Terrence Adeyanju
It's hard to think of a balmy day as a sign of the apocalypse. But you surely haven’t already forgotten Dec. 15. If you ran into friends on the street you probably uncomfortably skirted the question of why it was 68 degrees. Or “joked” about how we’re screwed and then made plans to grill. Because what else can you do?
Later that night your phone chirped a tornado warning. If you logged on you saw the blade-thin crescent of storms slicing across Iowa and Minnesota. Only five days before, Kentucky had been rolled by tornados in the terrifying dark of night. The winds were memorable, but we were spared the worst.
Just a few years ago we weren’t as lucky: Heavy rains in 2018 flooded basements and storm sewers on the isthmus and left Mazomanie submerged. Such unsettling events are now widespread and opinion polls in the U.S. and abroad over the past several years show that two out of three people are at least somewhat worried about climate change. It makes them feel sad, afraid and anxious.
These are understandable emotions in response to an overwhelmingly large, contentious and existential threat. But if there’s a bright side to planetary decline, it’s that scientists working to understand the nature of the threat are also realizing that a big part of successfully reining in climate change has to do with mending damaged landscapes and conserving wild nature. It’s work that Wisconsin understands, has pioneered, and used to be good at. Can it also begin to mend our broken political culture?
Judith Davidoff
Record-breaking rains in August 2018 raised Madison lake levels and submerged docks.

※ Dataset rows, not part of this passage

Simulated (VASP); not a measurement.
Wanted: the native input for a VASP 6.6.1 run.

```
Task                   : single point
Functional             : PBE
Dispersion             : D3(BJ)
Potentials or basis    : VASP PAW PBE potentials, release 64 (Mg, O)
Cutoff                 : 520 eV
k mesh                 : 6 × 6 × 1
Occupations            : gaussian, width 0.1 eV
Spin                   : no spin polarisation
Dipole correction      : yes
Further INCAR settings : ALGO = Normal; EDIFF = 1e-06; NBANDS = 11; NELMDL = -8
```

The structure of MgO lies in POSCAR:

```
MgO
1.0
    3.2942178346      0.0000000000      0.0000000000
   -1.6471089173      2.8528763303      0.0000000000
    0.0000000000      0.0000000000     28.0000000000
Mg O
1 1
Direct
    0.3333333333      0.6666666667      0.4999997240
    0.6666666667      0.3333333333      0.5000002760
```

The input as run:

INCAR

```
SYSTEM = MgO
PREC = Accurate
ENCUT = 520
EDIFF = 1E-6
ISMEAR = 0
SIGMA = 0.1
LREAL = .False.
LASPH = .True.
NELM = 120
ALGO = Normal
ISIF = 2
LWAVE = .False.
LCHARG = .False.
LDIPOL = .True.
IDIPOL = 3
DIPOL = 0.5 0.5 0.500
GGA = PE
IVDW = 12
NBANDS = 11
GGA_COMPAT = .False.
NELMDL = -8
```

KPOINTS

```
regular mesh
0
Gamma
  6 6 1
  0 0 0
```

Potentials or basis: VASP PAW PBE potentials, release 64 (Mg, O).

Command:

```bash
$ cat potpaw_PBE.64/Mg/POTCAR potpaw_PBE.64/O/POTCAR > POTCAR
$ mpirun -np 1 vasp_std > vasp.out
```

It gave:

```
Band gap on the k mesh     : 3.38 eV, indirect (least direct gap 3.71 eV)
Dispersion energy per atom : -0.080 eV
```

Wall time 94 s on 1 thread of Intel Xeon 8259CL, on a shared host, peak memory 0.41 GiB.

‘Once-in-a-lifetime’ storms
When the deluge began to fall in Ashland on July 11, 2016, MaryJo Gingras was buttoning down the last details of a backpacking trip. The storm was legendary, dropping 8-10 inches, and in some places more. An entire summer’s worth of rain fell in only eight hours.
As an avid backpacker, a little weather rarely bothers Gingras. But the next morning portions of her planned route were underwater. Scores of culverts had blown, severing roads all across northern Wisconsin. Regional damage topped $38 million, destroying local budgets. Just two years later, in June 2018, another “once-in-a-lifetime” storm hit.
That year Gingras became Ashland’s county conservationist. “This is a sign that we need to make changes,” she says of the storms. “It made me realize, very strongly, we have to change the way we manage if we are going to continue to be good stewards.”
The county land and water plan was due for an update, and as Gingras worked she discovered that the Forest Service’s Northern Institute of Applied Climate Science (NIACS) had a complete package of science-backed adaptation strategies and analysis for the North Country. NIACS is a geographically dispersed group of scientists and land managers that has been preparing for this moment for years, and it was a relief to find professional help.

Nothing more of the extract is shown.